Small wars don’t end in climactic battles—they fade into irrelevance over time. Without the change to a counterinsurgency strategy in Iraq, the gains of Alpha 1/24 might not have been amplified by subsequent units. It is easy now to see how a change to counterinsurgency strategy took advantage of a changing battlefield in a way that the old strategy could not. The evolution to a counterinsurgency strategy and the willingness to work with former adversaries shows the change over 4 years of war in Iraq. Alpha 1/24 took a chance with a daring local leader and it paid off. The Marines of Alpha 1/24 were painfully aware that past missteps made their job harder, and any similar missteps they made would set back the Marine mission in Anbar.

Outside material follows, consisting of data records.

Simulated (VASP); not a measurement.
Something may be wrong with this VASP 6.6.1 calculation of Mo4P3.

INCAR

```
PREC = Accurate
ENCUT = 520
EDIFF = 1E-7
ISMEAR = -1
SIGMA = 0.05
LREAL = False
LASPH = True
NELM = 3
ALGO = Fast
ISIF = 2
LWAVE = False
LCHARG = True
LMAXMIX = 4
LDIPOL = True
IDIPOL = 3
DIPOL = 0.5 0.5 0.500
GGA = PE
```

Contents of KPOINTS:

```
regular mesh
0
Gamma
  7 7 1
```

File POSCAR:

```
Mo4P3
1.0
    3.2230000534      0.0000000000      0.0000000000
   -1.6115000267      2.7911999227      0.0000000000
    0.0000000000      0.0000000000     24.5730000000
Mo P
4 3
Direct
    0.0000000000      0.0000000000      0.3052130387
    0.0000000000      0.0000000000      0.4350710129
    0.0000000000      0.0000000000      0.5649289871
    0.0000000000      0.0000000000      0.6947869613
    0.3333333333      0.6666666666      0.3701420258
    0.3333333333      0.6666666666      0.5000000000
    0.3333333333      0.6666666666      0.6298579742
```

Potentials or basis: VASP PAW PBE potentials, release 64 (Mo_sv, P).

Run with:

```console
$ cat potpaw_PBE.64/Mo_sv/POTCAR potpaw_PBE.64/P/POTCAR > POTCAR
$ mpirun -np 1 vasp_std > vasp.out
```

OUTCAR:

The histories of Iraq now include the caveat, “After the strategic missteps, then . . .,” which makes a veteran weep for those who died in the failed post-invasion strategy, amid the mess of de-Bathification and dissolution of the Iraqi Army. All through this book are pointed comments about past events that had consequences for the Marines in Iraq well beyond the immediate events themselves, like the Abu Ghraib prison scandal and the aborted first Battle of Fallujah in spring of 2004. What is frustrating is that U.S. efforts took so long to bear fruit, and that the mission in Afghanistan was stunted while Iraq was the focus of effort.
Fallujah Awakens is well worth the time of the small wars student looking to hone his craft, Iraq veterans still coming to terms with the totality of that conflict, and any other student of military history.